One has to take a bus the final kilometer into the town since the only cars allowed in Cinque Terre are the twisted metal wrecks at the bottom of the steep ravines. And then…one walks.
We found our quaint little hotel and began the long process of dragging our bags up to our room. It’s rumored that Sir Edmund Hillary trained for the Everest expedition by staying in Vernazza for three weeks. The reason that the hotel has a minimum stay of two days is that you could never get to your room and back in less time.

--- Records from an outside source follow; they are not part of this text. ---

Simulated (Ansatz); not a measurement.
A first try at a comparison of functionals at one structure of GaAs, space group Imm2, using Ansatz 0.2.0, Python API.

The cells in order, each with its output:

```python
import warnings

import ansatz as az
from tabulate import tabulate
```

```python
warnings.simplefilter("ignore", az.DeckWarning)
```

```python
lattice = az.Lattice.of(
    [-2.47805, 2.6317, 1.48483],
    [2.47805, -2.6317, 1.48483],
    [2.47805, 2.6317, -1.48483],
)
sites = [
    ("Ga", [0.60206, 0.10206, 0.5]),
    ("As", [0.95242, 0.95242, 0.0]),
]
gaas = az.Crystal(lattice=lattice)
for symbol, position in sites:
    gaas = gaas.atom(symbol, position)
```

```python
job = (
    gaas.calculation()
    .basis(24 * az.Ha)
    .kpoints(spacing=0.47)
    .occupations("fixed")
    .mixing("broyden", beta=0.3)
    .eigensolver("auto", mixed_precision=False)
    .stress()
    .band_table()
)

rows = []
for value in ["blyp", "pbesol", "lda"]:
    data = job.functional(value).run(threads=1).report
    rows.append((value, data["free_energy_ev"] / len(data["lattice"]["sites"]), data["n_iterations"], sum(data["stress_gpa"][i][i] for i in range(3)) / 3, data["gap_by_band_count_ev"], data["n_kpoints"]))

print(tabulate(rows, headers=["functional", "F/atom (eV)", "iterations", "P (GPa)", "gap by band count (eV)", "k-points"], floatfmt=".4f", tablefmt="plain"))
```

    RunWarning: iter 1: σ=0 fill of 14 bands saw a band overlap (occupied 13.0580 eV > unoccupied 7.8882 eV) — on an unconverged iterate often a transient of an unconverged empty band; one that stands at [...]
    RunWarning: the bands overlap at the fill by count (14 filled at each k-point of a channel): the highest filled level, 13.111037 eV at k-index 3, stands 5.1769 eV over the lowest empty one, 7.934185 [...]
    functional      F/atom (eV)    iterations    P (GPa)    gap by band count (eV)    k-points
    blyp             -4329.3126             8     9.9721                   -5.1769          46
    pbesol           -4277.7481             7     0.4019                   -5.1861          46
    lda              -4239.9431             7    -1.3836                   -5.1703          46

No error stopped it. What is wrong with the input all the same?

It seems that the Italians are quite environmentally conscientious. While I can’t say for sure that the narrow beds were recycled coffins, it was the first time I had ever slept in a bed with a lid on it. Despite that, they’re quite comfy. In-room entertainment was a 12 inch digital TV with one channel that featured live coverage of the annual accordion competition from Bucharest.
Despite all this, the place is wonderful. We got back down into the town square, having left our oxygen masks at the front desk, and headed to the restaurant that faced the lovely harbor and beach. When our waiter, Ainesse, told us he was from Morocco I immediately mentioned the Moroccan Olympic champion and 1500 meter world record holder, Hicham El Guerrouj. Ainesse positively beamed! From that point on we could do no wrong. Three rounds of drinks later he said he was giving us a discount on our beverages (which brought the total down to an amount equal to the national debt of Lichtenstein) and he reserved us a lovely table for dinner. After a leisurely stroll around town we arrived back at the restaurant in time to be seated next to a truly delightful couple from Louisville. The food was fabulous (fish for me, veal for Myra), the drinks both numerous and ample and the company of our new friends, Jimmy and Mimi, proved to be a fitting finale to our first day in “the five lands”.
Good ol’ Hicham El Guerrou. I’ll be sure to throw that name around when all of our international marketing folks are in town this week. Maybe I’ll get a discounted beverage as well. Can’t hurt to try.
“Hicham. You don’t know him? The runner? Mr. El Guerrou? Seriously? He’s great. Oh well … nice talking to you.”